I did not always maintain my natural hair. I’m not sure when I received my first relaxer but I believe it was in the 2nd or 3rd grade. Many girls my age loved getting their hair done. I hated it. I was tender headed and would always get burned by the relaxer. I dreaded it. As I got older, I had more freedom with how I styled my hair. Braids, doobies, and short haircuts were in regular rotation. Then my hair fell out. My hair fell out BADLY. I had my hair relaxed by a new beautician and he kept smoothing and smoothing and smoothing.
I remember saying, “My scalp is hot!
He said, “Oh no honey your hair isn’t straight yet.”
I waited five minutes. Then I said, “It really hurts!”
He responded, “I gotta make sure it sticks!”
He finally rinsed it out and I had scabs for days. A week later I went in for a deep conditioning and my hair came right out in the sink along with the beautiful finger waves he had sculpted.

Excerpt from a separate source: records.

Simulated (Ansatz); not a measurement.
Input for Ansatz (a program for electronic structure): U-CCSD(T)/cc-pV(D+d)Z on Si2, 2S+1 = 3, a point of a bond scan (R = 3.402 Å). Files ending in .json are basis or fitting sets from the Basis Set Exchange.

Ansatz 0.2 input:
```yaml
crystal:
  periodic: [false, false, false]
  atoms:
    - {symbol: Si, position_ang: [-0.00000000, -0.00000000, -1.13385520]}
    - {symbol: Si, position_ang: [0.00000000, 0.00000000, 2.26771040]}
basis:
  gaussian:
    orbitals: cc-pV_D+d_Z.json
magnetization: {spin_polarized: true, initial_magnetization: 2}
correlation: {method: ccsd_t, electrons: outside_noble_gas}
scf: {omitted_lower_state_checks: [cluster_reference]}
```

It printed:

After that, I had my hair braided. When it was time to take the braids out, I wondered why I kept torturing myself. I had all of the straight ends cut off and I felt FREE. There is something so liberating about cutting one’s hair off and I think every woman should do it at least once in her life. I let my hair grow after that and had various natural hairstyles. As it got longer, I became more impatient. I began to dread wash days. Who wanted to detangle? I wanted to be free!! Instead of cut it, I relaxed it again and regretted it immediately. Now I was trapped again. I was at the mercy of my beautician. I had to get that touch up and trim. I couldn’t let my edges get too fuzzy and don’t even look at my kitchen!!!! On July 7, 2007, I had my last chemical treatment. I had a fresh relaxer, wash and condition, beautifully trimmed ends, and I hated it. I wanted to be myself. I went home and promised myself that I would not relax my hair again and I’ve been natural ever since.
However, I must be honest with you. I don’t think your mama is a hair person. I’d much rather sit somewhere and read a book with a nice cup of coffee than do my hair. I’d rather flip through a glossy magazine than sit and get my hair braided. And the result? I have more bad hair days then good ones and I often go without moisturizing for longer than I should. I have started a pinterest board with motivation to do my third big chop. Whatever I do, I’ve decided to stay natural. It’s more than a style preference for me. Not only do I love a beautiful head of kinky curly hair, it’s important that you know you are beautiful just the way God made you. No mistakes were made. Your hair is art. It can speak volumes although your mouth is closed. You can wear it straight without chemically altering its structure. You have options. But your mama… Well.. Your mama is itching for another haircut. Let’s see what happens.
What I want you know? Your hair is perfect just the way it is. And should you be a hair person and love to change your hair often? I will support that. Just know that you don’t have to change a thing.